Oscar: Supporting Actor–Brennan, Walter

We are decalring 2015 as the Year of the Actor.  To celebrate this event, we will be surveying all the performers who have won the Best Supporting Actor and Best Supporting Actress from the first year this category was established, in 1936, to the present.

Walter Brennan

The first winner, Walter Brennan, was one of the finest character actors in American film history, a performer who had appeared in over 200 screen and TV roles.

Brennan’s considerable talents show in diversity of roles, though he is best remembered for his portrayals in Westerns, such as trail hand Nadine Groot in Red River (1948) and Deputy Stumpy in Rio Bravo (1959), both directed by Howard Hawks, both starring John Wayne.

He was the first actor to win three Oscar Awards and the only person to have won three Supporting Actor Awards, in 1936, 1938, and 1940.  (Several actors have won two Supporting Actor Oscars)

In the early years of the Academy Awards, extras were given the right to vote. Brennan was extremely popular with the Union of Film Extras, and since their numbers were overwhelming, he won each time he was nominated.  Some say that his third win led to the disenfranchisement of the Extras Union from Oscar voting.

He appeared in over 100 films (plus just as many TV roles) during a career that spanned nearly five decades.

Brennan is one of three men to win three acting Oscars.  The other two are Jack Nicholson (two lead and one supporting) and Daniel Day-Lewis (three lead Oscars).

Walter Andrew Brennan was born on  July 25, 1894 in Lynn, MA, less than two miles from his family’s home in Swampscott.  In school, Brennan became interested in acting and began to perform in vaudeville at the age of fifteen. While working as a bank clerk, he enlisted in the U.S. Army and served as a private with the 101st Field Artillery Regiment in France during World War I.

After the war, he moved to Guatemala and raised pineapples before settling down in Los Angeles. During the 1920s, he made a fortune in the real estate, but he lost most of his money during the Great Depression.

He began taking extra parts in 1925 and then bit parts, including The Invisible Man (1933), the Three Stooges short Woman Haters (1934), and Bride of Frankenstein (1935).

In the 1930s, he began appearing in better films in more substantial roles.  He received the very first Oscar for Supporting Actor as Swan Bostrom in the period film Come and Get It (1936). Two years later he portrayed town drunk and accused murderer Muff Potter in The Adventures of Tom Sawyer.

Throughout his career, Brennan played characters considerably older than he was in real life. The loss of teeth in a 1932 accident, rapidly thinning hair, thin build, and unusual vocal intonations made him seem older than he was.

In Northwest Passage, he wore a special dental prosthesis which made him appear to have rotting and broken teeth.

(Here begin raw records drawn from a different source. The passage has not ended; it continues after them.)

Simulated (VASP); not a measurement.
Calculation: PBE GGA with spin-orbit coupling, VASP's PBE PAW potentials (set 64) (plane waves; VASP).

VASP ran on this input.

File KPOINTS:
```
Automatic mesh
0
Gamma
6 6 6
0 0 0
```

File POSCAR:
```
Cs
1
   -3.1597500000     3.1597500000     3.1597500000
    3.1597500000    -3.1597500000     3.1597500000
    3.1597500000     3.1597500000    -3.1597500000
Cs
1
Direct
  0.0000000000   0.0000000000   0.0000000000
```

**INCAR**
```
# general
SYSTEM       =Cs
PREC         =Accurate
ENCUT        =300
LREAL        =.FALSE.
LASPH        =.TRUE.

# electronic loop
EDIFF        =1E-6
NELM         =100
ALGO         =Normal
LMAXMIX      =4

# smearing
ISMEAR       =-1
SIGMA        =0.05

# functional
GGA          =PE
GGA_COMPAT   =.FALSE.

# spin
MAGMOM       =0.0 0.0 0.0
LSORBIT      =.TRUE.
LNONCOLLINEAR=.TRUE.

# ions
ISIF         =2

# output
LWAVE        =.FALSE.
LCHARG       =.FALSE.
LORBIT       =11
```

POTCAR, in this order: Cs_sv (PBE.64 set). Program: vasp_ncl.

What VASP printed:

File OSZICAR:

For French director Jean Renoir’s first American film, Brennan played the top-billed lead in Swamp Water (1941), a drama co-starring Walter Huston and Dana Andrews.

In Sergeant York (also 1941), he played a sympathetic preacher and dry goods store owner who advised the title character (Gary Cooper, in his first Best Actor Oscar role).

In 1942 he played reporter Sam Blake who befriended and encouraged Lous Gehrig (also played by Cooper) in Pride of the Yankees, directed by Sam Wood.


Brennan was particularly adept at playing sidekicks, as the “grumpy old man” in films like To Have and Have Not (1944), Bogart’s vehicle which introduced to the screen Lauren Bacall.

Though mosly known for playing sympathetic men, Brennan also played some notable villains, such as Judge Roy Bean in The Westerner (1940) with Gary Cooper, for which he won his third best supporting actor Oscar.

He played ‘Old Man’ Clanton in My Darling Clementine (1946) opposite Henry Fonda, and the Oscar-nominated Cinerama production How the West Was Won (1962), as the murderous Colonel Jeb Hawkins in the James Stewart episode.

End Note:

He died on September 21, 1974

This column excludes Brennan’s rich work as a TV actor and his ultra-conservative right-wing politics.